National Australia Bank met forecasts with a 20 percent rise in second-half profit, driven by strong loan growth, and said it targeted revenue growth above the industry average.
NAB Group Chief Executive John Stewart said the bank had no direct exposure to distressed subprime loans, but said he expected business and housing credit to slow due to higher interest rates.
The Melbourne-based bank, which owns the UK's Yorkshire Bank and Clydesdale Bank, reported that annual profit rose 17.7 percent to A$4.4 billion (US$4.076 billion).
NAB also posted a cash profit of A$2.315 billion ($2.144 billion) for April to September, on an ongoing basis, up from A$1.930 billion from a year ago. Excluding the disposed businesses, the second-half cash earnings were A$2.299 billion.
Six analysts on average had forecast a profit of A$2.311 billion.
The solid result comes at a time when global banks are writing down billions of dollars because of their exposure to distressed subprime mortgage loans in the United States.
Australian banks have benefited from sixteen straight years of economic growth, while a three-decade low unemployment rate has kept lenders' bad debts under check.
But analysts expect higher funding costs, due to the global credit squeeze, and decade-high interest rates in Australia to slow the pace of profit growth.

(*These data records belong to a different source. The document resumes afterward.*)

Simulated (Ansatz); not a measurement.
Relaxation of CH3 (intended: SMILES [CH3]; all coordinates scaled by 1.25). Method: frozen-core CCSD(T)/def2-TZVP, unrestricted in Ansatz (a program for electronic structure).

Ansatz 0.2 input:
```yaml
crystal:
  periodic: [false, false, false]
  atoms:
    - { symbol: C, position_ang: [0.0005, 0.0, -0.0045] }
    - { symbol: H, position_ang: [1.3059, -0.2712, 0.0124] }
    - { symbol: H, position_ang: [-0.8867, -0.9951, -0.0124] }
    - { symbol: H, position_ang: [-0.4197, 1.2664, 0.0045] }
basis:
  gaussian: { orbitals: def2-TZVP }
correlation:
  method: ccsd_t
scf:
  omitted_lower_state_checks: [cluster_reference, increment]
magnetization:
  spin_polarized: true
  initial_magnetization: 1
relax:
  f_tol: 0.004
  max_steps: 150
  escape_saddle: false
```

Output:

"Asset quality measures show early signs of moving up from historically low levels but are within expectations for this stage of the credit cycle," Stewart said.
NAB's profit marks the end of Australian commercial banks' fiscal 2007 profit reporting season, which largely fell short of market expectations.
NAB's rivals, Australia and New Zealand Banking Group, St George Bank and Bank of Queensland, all announced plans to raise capital to sustain growth as lenders' funding costs rise.
National Australia Bank shares rose as much as 3.1 percent at the start of the Friday session. NAB shares are up 4.4 percent so far this year, lagging a 15 percent rise in the S&P/ASX 200 Index in the same period.